Saint Croix Island International Historic Site in Calais was my “hometown” national park unit. My parents had their retirement home very near to this park and as a National Park fan I used to come here very often. Saint Croix Island sits in the middle of the river between Maine and New Brunswick. In 1604, a French settlement began on the island, three years before English settlements in Jamestown. Saint Croix Island’s settlement was soon abandoned, following a terrible winter. When I visited the park years ago there was little more than a boat ramp and information placard at the site. Today there are extensive informative displays accompanied by statues representing various historical figures. There are rest room facilities and a fully staffed visitor center. There is no access to the island itself to protect its archeological and natural elements but the mainland area is well worth the visit. The neighboring shore in New Brunswick, Canada also has a park and display. It is great seeing small parks like this being properly represented.

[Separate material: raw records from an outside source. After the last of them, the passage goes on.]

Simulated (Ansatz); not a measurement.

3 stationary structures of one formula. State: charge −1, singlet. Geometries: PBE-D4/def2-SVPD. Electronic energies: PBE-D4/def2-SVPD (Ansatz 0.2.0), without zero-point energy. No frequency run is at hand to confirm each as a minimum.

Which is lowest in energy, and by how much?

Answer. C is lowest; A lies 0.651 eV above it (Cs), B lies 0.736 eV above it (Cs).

Fundy National Park is a national park of Canada located on the Bay of Fundy, near the village of Alma, New Brunswick. It was officially opened on 29 July 1950. The Park showcases a rugged coastline which rises up to the Canadian Highlands, the highest tides in the world and more than 25 waterfalls. At low tide, park visitors can explore the ocean floor where a variety of sea creatures (e.g., dog whelk, periwinkles, various seaweeds) cling to life. At high tide, the ocean floor disappears under 50 feet of salt water. There are 25 hiking trails throughout the park. The Caribou Plains trail and boardwalk provides access to upland forest and bog habitats. Dickson Falls is the most popular trail in the park.
Park amenities include a golf course, a heated saltwater swimming pool, three campgrounds, and a network of hiking and biking trails. The Dobson Trail and Fundy Footpath extend out of the park to Riverview and to St. Martins respectively.
A unique red-painted covered bridge is located at Point Wolfe.
I cannot remember the name but there is a wonderful restaurant just north of the park entrance, not only is the food great but the large windows are festooned with bird feeders and you can see more hummingbirds than you can count swarming over the feeders.
Mulholland Point Lighthouse was built in 1888 on the west side of Campobello Island, New Brunswick in the town of Welshpool to guide small coasters and freighters traveling into Cobscook and Passamaquoddy Bays through the Lubec Narrows. This route offered more shelter during foul weather than did the alternate route around the eastern side of Campobello Island. The light was donated to the Roosevelt Campobello International Park in 1984.
The East Quoddy Head or Head Harbor Lighthouse on Campobello Island in New Brunswick may very well be my favorite lighthouse on the entire east coast. My mother grew up across the Passamaquoddy Bay in Eastport, Maine and we visited this light station many times on family vacations. The unique part of this lighthouse is that it is located on an island that can only be accessed at low tide. The enormous tides of the Bay of Fundy completely inundate the surrounding islands making it impossible to return to the shore until the next low tide if you get your timing wrong. You make your way down staircases and ladders that stretch between several small islands to reach the last island where the lighthouse sits. This always made it quite the adventure as a young child. The adults in the group will marvel at the scenery and location.
Whales are very prevalent in the Bay of Fundy, one day we were at the lighthouse during whale season and we saw many whales surfacing out in the bay. My nephew Roger no more than 10-12 years old at the time kept missing the whale sightings so he climbed out onto the furthest point and complained that there were no whales to see. Seconds after he shouted this a large whale rolled on its side and extended its flipper just like in the stock photo below, not more than twenty feet from where he was standing. It was if the whale was waving at Roger.
Be sure to bring your binoculars and camera with you.